Bruno Latour's greatest hits vol III
maybe it is neighbourly to share the fruits of some of the grunt labour we do as students...the typing up of notes from books .. in the hope that we can weave some of these notes from big brains and minor poets through our own writings ..or use them to generate new trains of thoughts and aesthetic experiments
in that spirit i hereby post the few quotes i got from latour today ..honestly i find his theory hard, but sometimes i think its ok to skate around theory, and interpret it in your own way ... he has a nice turn of phrase anyway...
-------------------------------------
Latour, B. 2005, Reassembling the Social: An Introduction to Actor-Network-Theory, Oxford University Press, Oxford.
Page 31. Groups are not silent things, rather the provisional product and constant uproar made by the millions of contradictory voices about what is the group and who pertains to what.
Page 32 . ... whenever some work has to be done to trace to retrace the boundary of the group, other groupings are designated as being empty, archaic, dangerous, obsolete, and so on. It is always by comparison with other competing ties that any tie is emphasised. so for every group to be defined, a list of anti-groups to set up as well.... actors are always engaged in the business of mapping the 'social context' in which they are placed...
Page 44. Action is not done under the full control of consciousness; action should rather be felt as a node, a knot, and a conglomerate of many surprising sets of agencies that have to be slowly disentangled.

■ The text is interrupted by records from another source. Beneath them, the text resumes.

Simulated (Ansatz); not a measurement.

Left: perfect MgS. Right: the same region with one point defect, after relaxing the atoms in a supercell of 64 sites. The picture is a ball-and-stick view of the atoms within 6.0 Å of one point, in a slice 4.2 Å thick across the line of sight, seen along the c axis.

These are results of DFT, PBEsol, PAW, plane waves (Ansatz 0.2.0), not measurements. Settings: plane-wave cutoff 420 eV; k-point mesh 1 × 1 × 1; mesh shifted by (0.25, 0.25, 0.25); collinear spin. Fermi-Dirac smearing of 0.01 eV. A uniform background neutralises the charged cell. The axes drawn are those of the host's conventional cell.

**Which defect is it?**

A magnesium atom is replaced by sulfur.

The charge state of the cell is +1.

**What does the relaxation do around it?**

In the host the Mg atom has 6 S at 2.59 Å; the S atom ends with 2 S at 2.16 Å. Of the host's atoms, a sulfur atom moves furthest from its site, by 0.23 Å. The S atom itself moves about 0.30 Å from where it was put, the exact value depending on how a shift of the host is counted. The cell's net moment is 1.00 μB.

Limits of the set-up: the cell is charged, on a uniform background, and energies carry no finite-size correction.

Page 166.... any given interaction seems to overflow with elements are already in the situation coming from some other time, some other place, and generated by some other agency.... thus, if any observer is faithful to the direction suggested by this overflow, she will be lead away from any given interaction to some other places, other times, and other agencies that appear to have molded them into shape. It is as if a strong wind forbade anyone to stick to the local site and blew bystanders away; as if a strong current was always forcing us to abandon the local scene.
Page 168. ... the uneasy answer, one gets regarding those famed ' contexts ' is that there exists this something that renders the interaction possible by bringing on the scene most is necessary ingredients, but this 'something' is at once present behind and much too abstract to do anything. Structure is very powerful and yet much to weak and remote to have any efficacy. What is said to be the true source of everything 'real' and 'concrete'. that takes place in interactions does not seem to offer any dwelling for long. A second wind, a second current no less violent than the first, is now forcing any visitor away from the context and back to the local practical sites. Has the recent history of social sciences not been in large part of painful oscillation between two opposite poles, one more structural and the other more pragmatic?
Page 169 . ... the two obvious necessities of the social sciences: interactions overflowed by some structures that give shape to them; those structures themselves remained much too abstract, as long as they have not instantiated, mobilised, realised, or incarnated into some sort of local and lived interaction.
Page 176 . ... as soon as the local sites that manufacture global structures are underlined, it is the entire topography of the social world that is being modified. macro no longer describes a wider or larger site in which the micro would be embedded like some Russian Matryoshka doll, but another equally local, equally micro place, which is connected to many others through some medium transporting specific types of traces . No place can be said to be bigger than any other place, but some can be said to benefit from far safer connections with many more places than others . This move has a beneficial effect to keep the landscape flat, dense, since what earlier, in the pre-relative sociology, was situated 'above ' or 'below' remains, side by side and firmly on the same plane as the other loci which they were trying to overlook or include. What is highlighted much more vividly than before are all the connections, the cables, the means of transportation, the vehicles linking places together.
Page 177. ... a new topographical relationship becomes visible between the former micro and the former macro. The macro is neither 'above' nor 'low' the interactions, but added to them as another of their connections, feeding them and feeding off of them. There is no other known way to achieve changes in relative scale.
Page 178. What counts is the possibility for the enquirer to register that kind of 'networky' shape, whenever possible, instead of having to cut data into heaps: one local, one global. to tell an actor network story is to be able to capture those many connections without bungling them from the start by some a priori decision over what is the 'true size' of an Interaction or some social aggregate.
Page 179. An actor-network is traced, whenever, in the course of study, the decision is made to replace actors of whatever size by local and connected sites instead of ranking them into micro and macro. The two parts are essential, hence the hyphen. the first part ( the actor), reveals the narrow space in which all the grandiose ingredients of the world begin to be hatched; the second part (the network) may explain through which vehicles, which traces, which trails, which types of information, the world is being brought inside those places and then, after having been transformed there, are being pumped back out of its narrow walls. This is why the hyphenated 'network' is not there as a surreptitious presence of the Context, but remains what connects the actors together. Instead of being, like Context, another dimension giving volume to a too narrow and flat description, it allows the relations to remain flat and to pay in full the bill for the 'transaction costs '.